Or, They Don’t Make War Like They Used To
Raleigh Register, and North-Carolina Gazette, (Raleigh, NC) Tuesday, June 02, 1840
Great Britain vs China. – We are more than half inclined to join the Peace Society – buy the Prize dissertations – and go against all wars, just as Mr. Ladd does. If Great Britain can’t get up a better war than that which she is waging against China, she ought to be ashamed of herself, and never go to war at all. We have never known a more scurvy affair in the history of bloodshed.
Many of her own statesmen, who have either honesty or shame, blush for her. A resolution disapproving the course of the British government in relation to China, was lately introduced into the House of Commons, and after a stormy debate of three days, was lost by a majority of ten only. Ten righteous men would once have saved a Sodom, but they must have been a very different sort of men from the ten in the British Parliament who justify the war with China. – Exeter News Letter
I’m beginning to really like the editors of the Raleigh Register, and North Carolina Gazette.

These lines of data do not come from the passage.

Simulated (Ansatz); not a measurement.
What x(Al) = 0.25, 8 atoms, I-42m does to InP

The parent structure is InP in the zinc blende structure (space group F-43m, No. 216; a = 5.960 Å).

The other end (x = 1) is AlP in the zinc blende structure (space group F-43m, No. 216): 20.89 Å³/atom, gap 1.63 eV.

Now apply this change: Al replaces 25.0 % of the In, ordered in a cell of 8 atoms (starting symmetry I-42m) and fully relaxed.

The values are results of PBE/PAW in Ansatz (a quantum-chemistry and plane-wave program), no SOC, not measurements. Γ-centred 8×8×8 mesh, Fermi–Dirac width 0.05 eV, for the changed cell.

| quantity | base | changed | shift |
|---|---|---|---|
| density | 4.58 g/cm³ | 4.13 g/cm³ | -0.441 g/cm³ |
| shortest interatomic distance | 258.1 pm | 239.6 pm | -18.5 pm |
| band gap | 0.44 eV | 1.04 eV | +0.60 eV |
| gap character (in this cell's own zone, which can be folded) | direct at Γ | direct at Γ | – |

To close a few loops here: The American Peace Society was a Christian organization that campaigned for pacifism. Ladd was an Exeter and Harvard grad who became a sailor and worked his way up to captain in the New England merchant marine. He settled in Maine, where he ran the organization, and published its poorly edited house organ, The Harbinger of Peace from his home in Minot, ME.
Prior to his settling in Maine, Ladd ran a plantation in Florida that failed because he refused to use slave labor (sound like anyone?).
He was partly inspired to his activism by the Aroostook War, a conflict over timber rights in a valley whose ownership was disputed by the US and Canada (or, more accurately, the local citizens of each nation). This conflict was one of several diplomatic issues that was, circa 1840, souring British-American relations.